ContiFormer: Continuous-Time Transformer for Irregular Time Series Modeling


Contents

  1. Abstract
  2. Preliminaries
  3. Methodology
    1. Overview
    2. Embedding Layer
    3. Mamba Pre-processing Layer
    4. MambaFormer Layer
    5. Forecasting Layer
  4. Experiments


0. Abstract

Continuous-time dynamics on Irregular TS (ITS)

  • critical to account for (1) data evolution and (2) correlations that occur continuously


Previous works

  • a) RNN, Transformer models: discrete

    \(\rightarrow\) Limitations in generalizing to continuous-time data paradigms.

  • b) Neural ODEs

    • Promising results in dealing with ITS
    • Fail to capture the intricate correlations within these sequences


ContiFormer

  • Extends the relation modeling of Transformer to the continuous-time domain
  • Explicitly incorporates the modeling abilities of continuous dynamics of Neural ODEs with the attention mechanism of Transformers.


1. Introduction

Paragraph 1) Characteristics of ITS

  • (1) Irregularly generated or non-uniformly sampled observations with variable time intervals
  • (2) Still, the underlying data-generating process is assumed to be continuous
  • (3) Relationships among the observations can be intricate and continuously evolving.

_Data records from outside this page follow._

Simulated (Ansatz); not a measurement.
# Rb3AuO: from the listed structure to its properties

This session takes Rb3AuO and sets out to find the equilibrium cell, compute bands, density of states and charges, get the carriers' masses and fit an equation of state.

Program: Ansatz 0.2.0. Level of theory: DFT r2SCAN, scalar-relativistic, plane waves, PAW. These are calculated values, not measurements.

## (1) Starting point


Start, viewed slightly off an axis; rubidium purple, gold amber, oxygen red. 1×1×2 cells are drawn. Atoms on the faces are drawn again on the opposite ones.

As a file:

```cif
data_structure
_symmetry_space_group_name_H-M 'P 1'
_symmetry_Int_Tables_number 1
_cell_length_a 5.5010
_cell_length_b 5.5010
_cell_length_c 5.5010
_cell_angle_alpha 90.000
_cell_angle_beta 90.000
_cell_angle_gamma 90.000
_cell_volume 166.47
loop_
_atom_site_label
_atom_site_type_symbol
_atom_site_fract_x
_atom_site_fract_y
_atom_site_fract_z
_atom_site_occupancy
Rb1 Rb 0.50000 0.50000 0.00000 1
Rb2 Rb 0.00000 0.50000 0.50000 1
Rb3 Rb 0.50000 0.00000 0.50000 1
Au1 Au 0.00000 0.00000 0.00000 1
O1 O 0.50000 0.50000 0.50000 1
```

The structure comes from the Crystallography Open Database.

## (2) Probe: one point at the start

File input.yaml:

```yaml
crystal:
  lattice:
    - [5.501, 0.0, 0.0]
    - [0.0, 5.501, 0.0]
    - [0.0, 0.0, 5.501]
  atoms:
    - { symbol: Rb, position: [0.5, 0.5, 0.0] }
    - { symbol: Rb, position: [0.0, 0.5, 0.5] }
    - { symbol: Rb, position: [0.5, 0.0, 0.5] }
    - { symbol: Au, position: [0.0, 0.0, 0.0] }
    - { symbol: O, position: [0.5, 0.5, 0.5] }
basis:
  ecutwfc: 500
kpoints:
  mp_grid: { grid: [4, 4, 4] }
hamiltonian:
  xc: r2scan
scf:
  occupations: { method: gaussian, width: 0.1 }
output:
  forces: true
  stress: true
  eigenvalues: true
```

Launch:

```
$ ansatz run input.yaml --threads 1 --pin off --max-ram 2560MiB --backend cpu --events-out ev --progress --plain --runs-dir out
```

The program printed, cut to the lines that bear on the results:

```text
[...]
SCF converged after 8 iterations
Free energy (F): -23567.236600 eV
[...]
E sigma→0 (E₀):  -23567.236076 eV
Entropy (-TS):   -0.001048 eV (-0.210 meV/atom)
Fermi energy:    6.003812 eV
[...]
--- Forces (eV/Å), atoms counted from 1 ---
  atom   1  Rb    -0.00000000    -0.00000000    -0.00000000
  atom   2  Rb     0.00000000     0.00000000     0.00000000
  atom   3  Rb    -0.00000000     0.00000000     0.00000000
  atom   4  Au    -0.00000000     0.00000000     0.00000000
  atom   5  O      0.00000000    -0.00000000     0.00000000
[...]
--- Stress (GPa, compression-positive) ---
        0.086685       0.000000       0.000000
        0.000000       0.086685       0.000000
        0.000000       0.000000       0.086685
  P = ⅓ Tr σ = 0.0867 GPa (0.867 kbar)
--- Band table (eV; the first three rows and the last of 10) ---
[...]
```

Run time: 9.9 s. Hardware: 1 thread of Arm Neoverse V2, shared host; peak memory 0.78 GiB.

Paragraph 2) Challenges for moddel design

  • Divide into equally sized intervals??

\(\rightarrow\) Weverely damage the continuity of the data

  • Recent works)
    • Underlying continuous-time process is appreciated for ITS modeling
  • Argue that the correlation within the observed data is also constantly changing over time


Paragraph 3) Two main branches

  • (1) Neural ODEs & SSMs
    • Pros) Promising abilities for capturing the dynamic change of the system over time
    • Cons) Overlook the intricate relationship between observations
  • (2) RNN & Transformers
    • Pros) Capitalizes on the powerful inductive bias of NN
    • Cons) Fixed-time encoding or learning upon certain kernel functions … fails to capture the complicated input-dependent dynamic systems


Paragraph 4) ContiFormer (Continuous-Time Transformer)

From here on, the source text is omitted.